Here Comes the Sun, do do loo do
The end of May brings with it the unofficial close of winter season on the Cascade Lakes Highway. Even though snow still covers much of the trails and Mount Bachelor, as the days get longer and warmer, Bendites can’t help but think ahead towards warm-weather fun.I’ve always enjoyed the symbolic nature of the Nordic/bike transition of the Pole Pedal Paddle. It helps my own transition from skiing to biking. The winter reveling under the watchful eyes of the Three Sisters kept me sane through the season of low light. But, now it’s time to keep the tires pressurized and chain greased. With another great season in the snow, it’s important to recognize the organizations that work to make Central Oregon a world-class winter destination.
North of the Highway
Meissner Nordic joined Bend’s food cart craze this year with the addition of the Skinny Skis Cafe. Keeping up with social media, they even provided daily grooming reports on their website, Facebook page and even Twitter account.
The hugely successful Learn-to-Ski day, hosted by the Bend Endurance Academy, introduced 75 new skiers to the sport. The Luminaria Ski drew more than 500 people and raised more than $2000.
Next time you enjoy the Tangent Loop’s horizontal corduroy, consider the $43,000 price tag for annual grooming.

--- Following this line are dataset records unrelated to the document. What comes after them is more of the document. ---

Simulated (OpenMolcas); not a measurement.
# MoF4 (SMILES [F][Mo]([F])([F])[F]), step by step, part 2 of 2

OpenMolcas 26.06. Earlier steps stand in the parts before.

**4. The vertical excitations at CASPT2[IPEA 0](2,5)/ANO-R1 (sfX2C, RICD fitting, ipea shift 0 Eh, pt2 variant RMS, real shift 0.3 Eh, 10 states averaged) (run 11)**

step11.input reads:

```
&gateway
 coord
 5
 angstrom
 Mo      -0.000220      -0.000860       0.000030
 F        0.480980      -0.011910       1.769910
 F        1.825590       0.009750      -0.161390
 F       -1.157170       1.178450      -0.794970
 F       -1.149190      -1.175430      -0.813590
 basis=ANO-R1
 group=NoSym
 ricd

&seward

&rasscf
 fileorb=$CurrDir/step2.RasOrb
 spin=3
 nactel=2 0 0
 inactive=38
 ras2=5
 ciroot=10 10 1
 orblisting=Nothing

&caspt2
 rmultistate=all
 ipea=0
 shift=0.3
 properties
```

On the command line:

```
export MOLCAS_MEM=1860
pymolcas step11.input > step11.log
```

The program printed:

Meissner Nordic has some pretty big plans for the near future. This summer, the parking lot at Virginia Meissner will undergo an expansion that will double capacity and add new bathrooms. Within three to four years, look for a permanent warming hut built at the east end of the new parking lot.
Let’s hope they can achieve their goal of providing some sort of public transportation in the very near future.
If you want to help in the offseason, Meissner Nordic is currently searching for members to fill some upcoming vacancies on their board. Look to www.meissnernordic.org for more information.
The Other Side
On the dog-friendly side of the highway, a new snowshoe trail created high expectations at Wanoga. DogPac kept the dogs and skiers happy with consistent grooming until equipment failure forced the early retirement of their sno-cat.
During the season, skiers, and snowshoers enjoyed many bluebird trail days, along with Norwegian waffles, hot chocolate, and Swedish blueberry soup.
Check www.dogpac.org, for more information on supporting DogPac or any of their upcoming events, including August’s Ruff Run.
The End of the Road
The 2011-2012 season, with all of the early dry weeks and subsequent praying for snow, still managed to dump over 500 inches of white gold on Mount Bachelor. As the cornerstone of Bend’s winter tourism, I recognize the importance of a “good year” at Mount Bachelor, even if I prefer the emptiness of the backcountry.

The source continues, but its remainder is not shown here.